(i) Let the number of boys be $x$ and the number of girls be $y$. Then $x + y = 10$ and $y = x + 4$, i.e., $-x + y = 4$. Solving, $x + (x + 4) = 10$, so $2x = 6$ and $x = 3$; hence $y = 7$. The two lines meet at $(3, 7)$.
(ii) Let the cost of one pencil be $x$ and one pen be $y$. Then $5x + 7y = 50$ and $7x + 5y = 46$. Subtracting the second equation from the first gives $-2x + 2y = 4$, so $y = x + 2$. Substituting in $5x + 7y = 50$ gives $5x + 7x + 14 = 50$, so $x = 3$ and $y = 5$. The graph of the two lines intersects at $(3, 5)$.
(i) Boys $= 3$, girls $= 7$.
(ii) Cost of one pencil $= ₹3$, cost of one pen $= ₹5$.
(i) $\dfrac{a_1}{a_2} = \dfrac{5}{7}$ and $\dfrac{b_1}{b_2} = \dfrac{-4}{6}$ are not equal, so the lines intersect at one point.
(ii) $\dfrac{9}{18} = \dfrac{3}{6} = \dfrac{12}{24} = \dfrac{1}{2}$, so the lines are coincident.

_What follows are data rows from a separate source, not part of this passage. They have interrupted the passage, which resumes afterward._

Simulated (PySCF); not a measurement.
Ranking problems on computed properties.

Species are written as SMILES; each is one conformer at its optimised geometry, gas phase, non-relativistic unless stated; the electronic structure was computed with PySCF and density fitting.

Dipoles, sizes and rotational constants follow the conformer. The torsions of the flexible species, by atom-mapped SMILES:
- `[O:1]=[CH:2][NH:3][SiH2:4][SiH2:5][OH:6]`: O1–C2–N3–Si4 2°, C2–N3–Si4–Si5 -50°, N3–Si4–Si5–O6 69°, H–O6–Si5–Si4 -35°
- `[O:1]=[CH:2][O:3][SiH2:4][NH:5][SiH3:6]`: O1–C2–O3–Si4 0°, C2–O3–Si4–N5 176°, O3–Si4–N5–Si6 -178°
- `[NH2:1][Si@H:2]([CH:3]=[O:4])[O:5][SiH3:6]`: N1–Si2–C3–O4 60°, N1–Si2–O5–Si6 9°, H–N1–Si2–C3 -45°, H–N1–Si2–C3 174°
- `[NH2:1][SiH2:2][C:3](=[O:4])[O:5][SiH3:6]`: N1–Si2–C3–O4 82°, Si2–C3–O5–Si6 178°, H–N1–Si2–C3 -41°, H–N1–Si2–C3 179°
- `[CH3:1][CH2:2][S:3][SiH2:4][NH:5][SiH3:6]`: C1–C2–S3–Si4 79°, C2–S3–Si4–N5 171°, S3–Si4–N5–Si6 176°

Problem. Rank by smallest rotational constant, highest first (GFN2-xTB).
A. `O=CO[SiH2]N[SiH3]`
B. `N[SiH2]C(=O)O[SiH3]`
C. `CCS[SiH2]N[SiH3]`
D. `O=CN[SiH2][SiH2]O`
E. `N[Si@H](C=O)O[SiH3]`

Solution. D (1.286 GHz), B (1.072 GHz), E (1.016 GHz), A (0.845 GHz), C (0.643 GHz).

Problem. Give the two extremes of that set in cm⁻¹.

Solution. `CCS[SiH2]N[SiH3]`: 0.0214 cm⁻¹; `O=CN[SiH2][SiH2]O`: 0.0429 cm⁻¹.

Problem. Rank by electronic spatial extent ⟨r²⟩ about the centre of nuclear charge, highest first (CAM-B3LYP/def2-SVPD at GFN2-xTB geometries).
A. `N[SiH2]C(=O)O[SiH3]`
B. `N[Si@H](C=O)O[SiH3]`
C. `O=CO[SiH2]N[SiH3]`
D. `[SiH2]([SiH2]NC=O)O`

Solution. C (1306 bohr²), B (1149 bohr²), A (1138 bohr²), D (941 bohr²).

(iii) $\dfrac{6}{2} = \dfrac{-3}{-1} = 3$, but $\dfrac{10}{9} \neq 3$, so the lines are parallel.
(i) Intersect at a point.
(ii) Coincident lines.
(iii) Parallel lines.
A pair is consistent if the lines intersect or coincide, and inconsistent if they are parallel.
(i) $\dfrac{3}{2} \neq \dfrac{2}{-3}$, so the pair has a unique solution and is consistent.
(ii) $\dfrac{2}{4} = \dfrac{-3}{-6} \neq \dfrac{-8}{-9}$ in standard form, so the lines are parallel and the pair is inconsistent.
(iii) $\dfrac{3/2}{9} \neq \dfrac{5/3}{-10}$, so the lines intersect and the pair is consistent.
(iv) $\dfrac{5}{-10} = \dfrac{-3}{6} = \dfrac{-11}{22}$ in standard form, so the lines are coincident and the pair is consistent.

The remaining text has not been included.